Key Takeaways
Cardano’s (ADA) price has increased by 10% after dropping to $0.55 on Tuesday, April 8. Due to the jump, ADA’s value has retested $0.65, bringing back hopes that the altcoin might recover toward $1.
However, this rebound seems to have come with a troubling trend. Specifically, large ADA holders — popularly called whales —are quietly offloading their bags.
This wave of distribution could undermine the current consolidation and set the stage for renewed downside pressure. If the trend continues, here is what could happen to Cardano’s price.
On April 8, the total ADA holdings of whales owning between 1 million and 10 million tokens stood at $5.74 billion. As of this writing, that figure has dropped to $5.64 billion — indicating that these large holders have offloaded around 100 million ADA in just one week.
Cardano’s current price translates to roughly $65 million in sell-offs by key stakeholders. Typically, when whales add to their positions, it indicates buying pressure.

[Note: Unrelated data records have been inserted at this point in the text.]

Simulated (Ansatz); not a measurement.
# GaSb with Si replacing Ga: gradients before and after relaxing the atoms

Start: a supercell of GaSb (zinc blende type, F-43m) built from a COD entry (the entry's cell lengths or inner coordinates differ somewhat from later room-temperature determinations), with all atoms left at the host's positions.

In most cases, such a hike in accumulation translated to a higher value. However, the decline in whales’ holdings suggests that ADA’s price is likely to experience a notable downturn as long as this selling pressure continues.
Besides that, the funding rate also shows a bearish sentiment around ADA. The funding rate is a recurring payment between long and short traders in perpetual futures contracts — designed to keep the contract price close to the spot price.
If the metric is positive, there is more demand for longs. Negative funding indicates a higher demand for shorts. According to Coinglass, Cardano’s funding rate has dropped to the negative region, validating the bearish sentiment.
The cryptocurrency might not see a short squeeze if the reading does not get extremely negative. A short squeeze is a quick price spike that happens when short sellers are forced to buy back their positions.
It happens when many traders are short (betting price will decrease), indirectly causing even more price acceleration.
Since that is not the case, ADA is unlikely to see increased demand. Instead, Cardano’s price might erase some or all of its recent 10% gain.
From a technical standpoint, Cardano’s price recently broke out of a falling wedge on the daily chart. Despite that, the token continues to trade below the 20-period Exponential Moving Average (EMA), which is a key support.
Trading below this support means that the trend around ADA is bearish. In line with this trend, the Relative Strength Index (RSI) has dropped below the neutral line, indicating that the momentum around the token is not bullish.
This position could cause Cardano’s price to fall back to $0.55 if sustained. However, if the cryptocurrency continues to trade above the falling wedge with increased volume and a bullish momentum, this decline might not happen.
ADA could bounce to $0.70 at the 0.382 Fibonacci level in that scenario. In a highly bullish scenario, the altcoin’s market value might rise to $0.94 near the 0.618 golden pocket ratio.